I use both soft and oil pastels occasionally, because it’s like painting without the mess. You can see the work I’ve done in pastels HERE.
I was amused to find that, in New Zealand, rather than saying pas-TEL, they say PAS-t’l, almost without the ‘e’ – never could get used to that!
Pastels were invented at the end of the fifteenth century in northern Italy, and it is thought that Leonardo da Vinci was the first artist to use them, although none of his pastel drawings are known today.
Chalk pastels are made by blending dry powdered pigments with a nongreasy liquid binding medium such as gum arabic.
The resultant paste is usually rolled into a stick and then dried. A wide spectrum of pastel colors is possible.
By the eighteenth century, some artists endeavored to imitate the power and richness of oil painting through a more painterly style of draftsmanship, so that many of the finest pastels of the period are known as “pastel paintings.”
Oil pastels are considered a fast medium because they are easy to paint with and convenient to carry; for this reason they are often used for sketching, but can also be used for sustained works.
Oil pastel (also called wax oil crayon) is a painting and drawing medium with characteristics similar to pastels and wax crayons.
Unlike “soft” or “French” pastel sticks, which are made with a gum or methyl cellulose binder, oil pastels consist of pigment mixed with non-drying oil and a wax binder.

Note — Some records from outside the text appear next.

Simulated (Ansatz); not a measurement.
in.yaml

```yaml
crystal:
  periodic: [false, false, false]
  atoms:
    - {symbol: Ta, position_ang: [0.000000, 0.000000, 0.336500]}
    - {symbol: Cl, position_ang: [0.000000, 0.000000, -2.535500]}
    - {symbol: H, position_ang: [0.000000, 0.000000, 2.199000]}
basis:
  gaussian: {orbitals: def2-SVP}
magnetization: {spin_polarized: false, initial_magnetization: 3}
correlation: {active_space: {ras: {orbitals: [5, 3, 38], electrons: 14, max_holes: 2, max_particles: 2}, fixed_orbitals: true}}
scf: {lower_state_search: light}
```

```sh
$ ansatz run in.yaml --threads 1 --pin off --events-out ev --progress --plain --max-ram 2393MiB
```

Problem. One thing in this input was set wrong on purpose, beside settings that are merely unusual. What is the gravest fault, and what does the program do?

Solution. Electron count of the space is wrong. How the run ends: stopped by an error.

The surface of an oil pastel painting is therefore less powdery, but more difficult to protect with a fixative.
Oil pastels provide a harder edge than “soft” or “French” pastels but are more difficult to blend. Until the addition of a stabiliser in 1927, oil pastels came in two types: winter pastels with additional oil to prevent hardening and summer pastels with little oil to avoid melting.